While less formal than trials, the manner in which you present yourself at deposition is important. Kevin Quinley advises: “Make a good appearance. That means your demeanor, your attire, and your interactions, not only with opposing counsel but with the court reporter. More and more are on Zoom, but in the olden days—and maybe in the future if we revert back to in-person depositions—greet and meet the videographer and the court reporter. Everything you do is on stage and noticed there.”
You can’t become wedded to everything good for your side or bad for the other side because the lawyers are so good at asking modifications to questions that you’ll find yourself in a ditch someplace, and you won’t be able to figure out how you got there. -Richard Leisner
While attorneys have a duty to the end client, the expert witness’ duty is to the unvarnished truth. Depositions are under oath, and all questions must be answered. Healthcare compliance expert Jean Acevedo puts it simply, “Independence and objectivity have got to be paramount.”
Even with the most thorough preparation, there will inevitably be questions for which you do not have an answer. When this happens, attorney Stephen Embry advises, “[I]f you admit something in a deposition, admit it. Do not fight it. Do not fight something not worth fighting. By fighting, you lose your credibility.” Economics expert Dr. Elliot Fishman concurs:
If I do not know the answer, I will say I do not know. That is perfectly acceptable in a deposition [. . .] That is also what unsettles the other side. When the expert is not trying to know everything or pretends to know everything—I mean, gosh, 20% of the time in a deposition, I will concede the other side is right in every case. Perfect. Sure. Why not? An expert is not advocating his client’s position. This is important for new experts and maybe new attorneys to understand. We have an ethical obligation to be objective and put an engagement letter in my retainer letter so I may obtain findings that are helpful to your client, neutral to your client, and, or even hurtful to your client. The expert is objective, and his ultimate responsibility is to the court, not to their client.

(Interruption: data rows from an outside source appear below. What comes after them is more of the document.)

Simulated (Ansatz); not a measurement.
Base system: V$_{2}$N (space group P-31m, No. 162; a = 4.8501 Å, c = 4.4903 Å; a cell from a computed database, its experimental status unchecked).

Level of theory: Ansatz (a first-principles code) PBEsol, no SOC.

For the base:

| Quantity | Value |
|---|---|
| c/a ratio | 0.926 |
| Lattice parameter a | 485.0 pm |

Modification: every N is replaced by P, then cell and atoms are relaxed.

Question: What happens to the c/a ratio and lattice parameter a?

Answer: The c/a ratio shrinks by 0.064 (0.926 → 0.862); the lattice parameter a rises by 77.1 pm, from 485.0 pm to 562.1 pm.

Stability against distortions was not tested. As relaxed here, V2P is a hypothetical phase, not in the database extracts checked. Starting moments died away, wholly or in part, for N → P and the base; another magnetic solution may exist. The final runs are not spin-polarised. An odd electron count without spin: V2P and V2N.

Being objective and truthful includes the report which you may rely on during depositions. Imaging forensics expert George Reis recalls his first civil engagement:
My first civil case was a brutal 7-hour deposition. I went home at the end of the day and told my wife I felt like I had been beaten up. She said, “Maybe you should be a boxer.” In that deposition, I had no prep from the attorney. The first half of the deposition went swimmingly. Everything was great. After lunch, the second half focused on one thing: what I wrote in the report. I did not have enough knowledge and should not have written in there. That was a great lesson to learn on a first deposition. Do not put anything in your report that you do not know and cannot back up.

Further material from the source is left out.